Now all roads lead to France and heavy is the tread
Of the living; but the dead returning lightly dance.
Edward Thomas, Roads

Monday, June 9, 2014

War Artist Fernand Léger

Léger in His Studio, Probably After the Great War

Fernand Léger (1881–1955) was an established French artist at the time war broke out. He had seen earlier national service and was recalled to the army in 1914 and was assigned to the Engineer Corps. He saw extensive service in the Argonne sector near Verdun for two years when he became a victim of mustard gas. His most famous war work, known as the "The Card Players" was created while he was recuperating. His style is described as a  naive, energetic modified form of cubism, with machine-like figures using flat tones of pure primary colors, black, white, and gray.

July 14, 1914
Last Work Before the Declaration of War

The Proof That the Man Descended from the Monkey, 1915

But how much of an effect did the war have on Léger? Any feelings of despair or cynicism provoked by first-hand contact with its carnage are markedly absent from the work. Léger was, in fact, invigorated by the contact with his “new companions” in the Engineer Corps—“the whole of the French people”. Then there was the “dazzling” sight of “the breech of a 75-millimetre gun which was standing uncovered in the sunlight: the magic of light on white metal.” World War One didn’t alter Léger’s take on the machine. If anything, it emboldened a sensibility already entranced by the machine’s regularity, precision, and power. Admittedly, a revived humanism did enter the work, if not always in imagery—Léger’s figures are always robots or symbols, never flesh-and-blood entities—then in spirit and reach. Compare Leger’s art with that of post-war contemporaries like Otto Dix, Max Ernst, or Max Beckmann, and Léger comes off as positively sunny. Not every artist who has experienced suffering has to suffer in the studio. Léger remained something of a utopian until the end of his days. You can’t help but think: More power to him.

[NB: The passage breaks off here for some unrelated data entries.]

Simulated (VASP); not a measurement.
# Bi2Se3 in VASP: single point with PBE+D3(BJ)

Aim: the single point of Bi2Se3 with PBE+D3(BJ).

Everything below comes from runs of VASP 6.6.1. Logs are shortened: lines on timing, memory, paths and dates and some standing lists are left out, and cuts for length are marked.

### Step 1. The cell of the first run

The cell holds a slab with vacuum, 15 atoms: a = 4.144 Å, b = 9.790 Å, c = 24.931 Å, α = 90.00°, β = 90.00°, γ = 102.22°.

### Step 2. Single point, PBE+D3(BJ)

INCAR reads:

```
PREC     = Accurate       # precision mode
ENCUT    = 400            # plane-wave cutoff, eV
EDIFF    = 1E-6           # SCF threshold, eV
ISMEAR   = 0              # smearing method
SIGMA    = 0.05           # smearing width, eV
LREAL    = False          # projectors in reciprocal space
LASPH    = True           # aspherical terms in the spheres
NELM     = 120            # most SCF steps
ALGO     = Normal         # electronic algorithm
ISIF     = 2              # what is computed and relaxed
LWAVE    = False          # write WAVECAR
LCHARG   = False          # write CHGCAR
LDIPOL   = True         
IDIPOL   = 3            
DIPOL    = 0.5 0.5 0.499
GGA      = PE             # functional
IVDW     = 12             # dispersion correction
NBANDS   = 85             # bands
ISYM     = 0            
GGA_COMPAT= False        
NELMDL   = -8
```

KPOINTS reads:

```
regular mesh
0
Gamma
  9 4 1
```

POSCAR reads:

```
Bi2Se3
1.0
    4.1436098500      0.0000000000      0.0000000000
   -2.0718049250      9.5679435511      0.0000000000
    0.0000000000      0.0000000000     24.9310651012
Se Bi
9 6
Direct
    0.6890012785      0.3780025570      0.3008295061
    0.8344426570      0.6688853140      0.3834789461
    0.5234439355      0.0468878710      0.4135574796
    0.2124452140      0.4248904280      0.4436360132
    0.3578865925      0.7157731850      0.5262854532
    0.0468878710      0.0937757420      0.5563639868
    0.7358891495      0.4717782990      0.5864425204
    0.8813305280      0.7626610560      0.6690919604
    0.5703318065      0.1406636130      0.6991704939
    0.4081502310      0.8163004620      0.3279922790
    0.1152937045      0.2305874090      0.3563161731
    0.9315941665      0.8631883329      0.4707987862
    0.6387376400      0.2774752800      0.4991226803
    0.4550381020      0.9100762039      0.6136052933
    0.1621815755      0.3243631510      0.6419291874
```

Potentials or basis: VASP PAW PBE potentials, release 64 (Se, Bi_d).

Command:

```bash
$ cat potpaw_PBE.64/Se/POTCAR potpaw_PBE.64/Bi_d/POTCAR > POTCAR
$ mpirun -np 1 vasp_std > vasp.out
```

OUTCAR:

Commentary by Mario Naves in his blog Too Much Art

The Card Party, 1917

The Plane Crash, ?

Léger consistently embraced an industrial style for the rest of his career. He took refuge 1940–45 in the USA, where he started to make compositions of divers, acrobats, and cyclists. Returning in 1945 to France, became a communist, and in his last years was active not only as a painter but as designer for the ballet and of polychrome sculpture in ceramic, mosaics, and stained glass. Léger died at Gif-sur-Yvette in 1955.